Sunday 27 January 2013


The return of mild weather has started the Song Thrushes singing again.


But the Mistle Thrushes and Great Tits, having once started, never stopped at the depth of the cold spell.

Shovellers have also returned to the Long Water after they were forced on to the Serpentine by the ice. But most of them remain in the exact centre of the Serpentine, near the boat hire jetty, where they form an endlessly gyrating circle.


The Bearded Tits were in their usual place near the Diana fountain. The warm sunny day gave a perfect light for photographing them, but the brisk gusty wind made it extremely difficult even to get them into the frame as the reeds thrashed around. I was lucky to get one shot unobstructed by reed stems.


On of the pair of Moorhens on the willow tree near the bridge was eating moss and lichen off the tree trunk.


It is remarkable what Moorhens will eat: pretty much anything of animal or vegetable origin, included the most unattractive fare such as gull droppings. The secret of the success of these modest birds is their adaptability. Their diet is anything they can find, and their living quarters more or less anywhere. I have seen a pair of Moorhens nesting in the ornamental structure at the corner of the Edgware Road and Sussex Gardens, which resembles a fountain but actually has no water, just a bed of sharp chippings of blue glass. Apparently they were going to a lily pond in a nearby block of flats to get something to drink, because I saw them there once. And they would have been eating the discarded snacks of the Edgware Road pedestrians; better than moss anyway.

No sign of the male Tawny Owl, despite the sunshine that might have brought him out of the hollow tree housing the pair's nest. I am sure that he will be out fairly soon, sitting in the notch in the broken top of the tree which guards the entrance to their nest.

Update: in a comment on my post of Friday 25th, which mentioned a Lesser Black-Backed Gull playing with a ball, Joseph writes:
I saw this gull seriously worrying the ball on Wednesday 23 January at the side of the Serpentine near the triangle car park. It was pecking purposefully at it as though it expected to find something inside. Could its activity two days down the line be the triumph of hope over experience?

This is seriously strange. I can't imagine why the gull would keep a ball for two days, as if it were a private toy, or return to it where it had left it. By the 25th, the gull had made a large rip in the ball, so it would have been clear that there was nothing inside. Has anyone else seen similar behaviour?
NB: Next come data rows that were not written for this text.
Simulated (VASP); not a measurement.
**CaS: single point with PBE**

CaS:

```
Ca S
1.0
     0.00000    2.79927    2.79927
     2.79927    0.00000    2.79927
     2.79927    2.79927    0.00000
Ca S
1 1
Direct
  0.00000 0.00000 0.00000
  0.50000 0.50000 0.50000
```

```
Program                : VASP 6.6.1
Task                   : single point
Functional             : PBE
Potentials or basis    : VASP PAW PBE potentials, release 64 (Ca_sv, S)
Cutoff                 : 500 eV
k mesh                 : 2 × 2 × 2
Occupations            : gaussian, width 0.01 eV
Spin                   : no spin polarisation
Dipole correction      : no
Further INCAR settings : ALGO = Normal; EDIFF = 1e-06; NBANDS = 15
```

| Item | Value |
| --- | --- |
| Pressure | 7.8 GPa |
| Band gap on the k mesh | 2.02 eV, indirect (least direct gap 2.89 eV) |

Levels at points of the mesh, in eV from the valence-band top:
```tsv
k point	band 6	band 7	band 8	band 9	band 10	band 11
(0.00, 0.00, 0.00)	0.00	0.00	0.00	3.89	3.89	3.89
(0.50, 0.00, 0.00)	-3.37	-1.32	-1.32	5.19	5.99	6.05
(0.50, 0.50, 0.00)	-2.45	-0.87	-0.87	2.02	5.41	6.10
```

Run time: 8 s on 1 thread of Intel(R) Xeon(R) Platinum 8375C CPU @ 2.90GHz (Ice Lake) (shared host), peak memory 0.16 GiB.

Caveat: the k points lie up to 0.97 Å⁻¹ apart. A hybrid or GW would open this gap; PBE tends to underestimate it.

Later: have just found a YouTube clip of a Northwestern Crow and a Glaucous-Winged Gull playing with a ball on the ice. In this case the crow was the instigator of the game, and it is something you might expect from one of these playful birds.

2 comments:

  1. Just to confirm that when I saw the gull the ball was intact and the bird immediately pounced on it each time it fell from its beak or scooted away from its pecking, seemingly regarding the ball as an animate object that was trying to get away. Contrary to what I suggested, your interpretation of what it was doing two days down the line seems to fit better. Having opened up the ball and bashed it about for two days - and your observation that it was no longer paying it the close attention I'd witnessed - suggests you were right to see it as something other than a food item.
    I haven't seen any sign of the ball since.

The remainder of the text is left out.